Life

Hometown Hockey: Following the North Star

His day job’s at the local nickel mine. The rest of the time, he’s coaching.

Thomas Fricke

Thomas Fricke

Hometown Hockey, with host Ron MacLean, will be in Thompson on March 7 and 8. The show airs on March 8, on CityTV. For more, visit HometownHockey.com.

It’s just before midnight on a bitterly cold Thursday in Thompson, Man. Doug Korman is loading the Norman Northstars Midget AAA hockey team onto a bus that will take them on an eight-hour pilgrimage south—maybe to Winnipeg or Brandon or even Kenora, Ont. The team will arrive at its destination early the next morning, and Korman will check all his 16- and 17-year-olds into their hotel rooms, try to get them a reasonable breakfast and tell them to get as much sleep as they can until 2:00 that afternoon. That’s when they’ll all rise for a pre-game meal, a thorough chalk talk and a game in the evening. Then it’s back on the bus to another town, another community for another game on Saturday night, then one more town on Sunday afternoon, before they pile onto that bus for the final time and, if it doesn’t break down somewhere along the northern Manitoba highway, head back to Thompson. The boys will arrive home at 3:00 on Monday morning, get what sleep they can, and get up for the first period of school a few hours later, while Korman pulls into work at a nickel mine.

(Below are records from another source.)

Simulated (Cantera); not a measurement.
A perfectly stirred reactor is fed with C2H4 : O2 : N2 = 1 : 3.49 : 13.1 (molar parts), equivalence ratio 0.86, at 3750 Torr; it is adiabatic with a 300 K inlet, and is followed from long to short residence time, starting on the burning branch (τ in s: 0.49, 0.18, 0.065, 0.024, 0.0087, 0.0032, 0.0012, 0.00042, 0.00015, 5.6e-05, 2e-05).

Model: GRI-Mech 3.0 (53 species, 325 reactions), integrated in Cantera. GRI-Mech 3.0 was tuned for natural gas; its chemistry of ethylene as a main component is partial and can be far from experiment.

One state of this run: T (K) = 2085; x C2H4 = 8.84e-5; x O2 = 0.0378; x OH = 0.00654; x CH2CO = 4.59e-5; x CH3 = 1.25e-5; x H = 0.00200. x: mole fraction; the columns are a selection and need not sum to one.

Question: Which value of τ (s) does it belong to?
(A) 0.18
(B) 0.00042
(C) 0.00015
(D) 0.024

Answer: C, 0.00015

That’s one road trip. In a season, Korman and the Northstars will make seven. And this is the coach’s 21st year doing it. “If I try to think about the number of kids I’ve coached and how many miles I’ve logged on the bus,” Korman says, “it’s completely mind-boggling.”

Korman has been at the helm of the Northstars for so long, he’s begun coaching the children of past players. He’s been to players’ weddings; he’s been around for the births of their kids; he’s given eulogies at their funerals. He’s watched them go on to play junior hockey; he’s seen them become doctors, labourers, RCMP officers; he’s kept in touch with those who came from Native communities surrounding Thompson, and leaned on them as scouts of new talent at their reserves. He’s been all-in with the Northstars since his first year coaching in 1986. Over the decades, he’s stepped away for a year here and there, whether by his own compulsion or because a group of parents thinks he’s too strict. But he’s always found his way back to the team.

He’s running practices twice a week and dry-land training another two days. He’s taking his players to local elementary schools to speak to kids. He’s ferrying others to community appearances. He’s sitting in on his players’ once-a-week tutoring sessions to make sure they keep their noses in their books. “It’s seven days a week—from late August right through until March,” Korman says. “It’s a grind. It’s like having another job.”

And you know he loves it. He’s lived in Thompson since 1965, minus his time playing junior hockey in Saskatchewan and Alberta; his stint at the University of Manitoba, where he played for legendary coach Wayne Fleming; and a three-year spell playing in West Germany when they still had the wall. He’s enamoured with the North—the hunting, the fishing, the way of life. This small mining community of 14,000, where there’s hockey paraphernalia in the windows of all the businesses and everyone in town knows a Northstar when they see him—it’s where he’s meant to be. “I love the game and I love the relationships that I’ve built through it. I love seeing these kids succeed and watching them grow throughout their lives,” Korman says. “And it keeps me young. If I only hung out with a bunch of old guys, I’d get old awfully quick.”